Looking at the documentation of ABCs offered, the only abstract method that is required for an iterable is __iter__
. From my perspective, this worked great for my function because the in
operator can just iterate over input, see if the value exists and return the result I expect. My test cases with the list seemed to validate this behavior, but I had overlooked a more subtle behavior of the in
operator.
How does in
actually behave?#
If I had looked at the Membership test operations documentation, I would have found that the in
and not in
operators actually have multiple methods to check for existence. While I thought __iter__
would be how in
would verify the membership, it actually first checks if the class has a __contains__
method first. This is because there may be a more efficient method for determining membership than a simple iteration. Interestingly, if a function doesn’t have __iter__
, it will default back to using __getitem__
until it goes off the end of the object as a simplistic iterator.
Since the Iterable
ABC only requires the existence of __iter__
, but allows other methods to be defined, you do not know which way in
will be called when using that typing definition. Thus, our code was now calling the __contains__
function when a dictionary was passed in.

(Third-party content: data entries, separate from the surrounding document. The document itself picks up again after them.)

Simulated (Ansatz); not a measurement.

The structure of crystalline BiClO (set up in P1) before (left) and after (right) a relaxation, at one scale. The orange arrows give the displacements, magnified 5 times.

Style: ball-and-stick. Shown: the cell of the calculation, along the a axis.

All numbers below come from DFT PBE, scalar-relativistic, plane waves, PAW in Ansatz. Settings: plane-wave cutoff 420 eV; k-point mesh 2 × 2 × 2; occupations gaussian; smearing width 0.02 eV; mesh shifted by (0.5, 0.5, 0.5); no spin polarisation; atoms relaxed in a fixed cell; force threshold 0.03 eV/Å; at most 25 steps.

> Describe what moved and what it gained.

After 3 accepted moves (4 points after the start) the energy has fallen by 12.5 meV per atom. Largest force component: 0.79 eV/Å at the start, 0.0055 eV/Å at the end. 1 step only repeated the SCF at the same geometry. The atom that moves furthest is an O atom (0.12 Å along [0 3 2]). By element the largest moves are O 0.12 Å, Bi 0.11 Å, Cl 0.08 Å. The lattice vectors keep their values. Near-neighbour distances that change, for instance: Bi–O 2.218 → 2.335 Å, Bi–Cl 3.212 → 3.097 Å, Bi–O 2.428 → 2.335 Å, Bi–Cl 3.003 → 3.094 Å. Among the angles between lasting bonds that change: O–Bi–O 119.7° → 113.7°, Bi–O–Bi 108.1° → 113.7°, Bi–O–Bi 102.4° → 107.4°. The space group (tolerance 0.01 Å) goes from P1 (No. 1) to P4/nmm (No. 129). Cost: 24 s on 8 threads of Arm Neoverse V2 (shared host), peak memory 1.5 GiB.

Why does this fail type checking?#
Since type checking is only verifying that the __iter__
method exists, a dictionary is a valid input, as long as it is holding DBRecord
objects.
The next logical change would be to use something like a Collection
from the collections.abc
, since this requires a __contains__
to be present. Therefore, our type checking would then throw an error since it would know to check that __contains__
is valid. Pyright (and to my knowledge other Python type checkers) won’t be able to do this deep analysis about if an object is hashable or not. Therefore, this appears as a runtime error without a way to check it during static type checks.
Possible Solutions#
This section proposes a series of solutions. Depending on the application, some of these solutions may or may not be viable.
Using a different input type#
The easiest solution is to use a different input type to our function that eliminates the set
(and other hashing classes like dict
). The way I quickly fixed it was by using a Sequence
instead. While this doesn’t eliminate there being a Sequence
that uses hashing for __contains__
, that is not the case for the base classes. Sets and dictionaries are not sequences. Our function definition is now simply:
def store_record_in_db_if_new(current_rows: Sequence[DBRecord], row: DBRecord) -> bool:
Another option is using a list
. This is a stronger level of safety, since we know a list doesn’t have issues with hashing for __contains__
(unless Python changes this implementation). But it does mean that a user cannot call the function with a variety of valid inputs like a dict.keys()
call, or a tuple
. Thus, I avoided this option, but in a case where stronger type safety is favored over flexibility it may be a preferred solution.
def store_record_in_db_if_new(current_rows: list[DBRecord], row: DBRecord) -> bool:
To keep the blog short, you can look at the change_input_typing.py
on GitHub for a full working function and test cases.
Changing the dataclass object#
Another possible solution is to make the dataclass object hashable. Looking through the dataclass documentation, there is the information about frozen instances. If the dataclass decorator is called with a frozen=True
parameter, the object will not be able to be modified with setting attributes. In the default configuration, just setting this parameter will now let the dataclass generate a __hash__
function.
There are some caveats to when this __hash__
function is generated. First, all the items within the dataclass must be immutable for this to work. Using a list, or other mutable object will cause the same unhashable runtime errors we are trying to fix. Also, the user can override __eq__
, __hash__
, or set the unsafe_hash
parameter. All of this will change the behavior from what I have specified above.
In this sample case, none of these caveats are applicable so we can simply use the frozen=True
for our dataclass:
@dataclass(frozen=True)
class FrozenDBRecord:
name: str
age: int
For my actual code, I wasn’t able to do this because the objects had mutable data types, and needed to be mutable. Therefore, I opted for the earlier solutions.
Creating a new set of test cases for inputs with dictionaries validates that this works as intended. If you want to see samples of the test cases, see the frozen_dataclass.py
on GitHub.
Conclusions and lessons learned#
Type checking in not infallible. Without understanding how some of the more complex double underscore (sometimes called dunder) methods work and are called, the code may not behave as originally thought. Even test cases don’t work if you aren’t testing the failing test cases. So even though Python is supposedly an “easy” language, there are subtle things that can bite you.
This also brings up the debate on whether or not using the abstract types is best for functions. I still prefer it for the ease to interface with different modules or use inheritance. Part of this also depends on the criticality of your infrastructure. While my system was important, if it went down it only impacted my org and was on a small number of machines, meaning a fix could be rolled out quickly.
Overall my fix to the problem was very fast, where I just changed an input type and used type checking to fix the broken call points. But it lead to a much deeper dive to truly understand how some of the hidden methods and operators function in Python.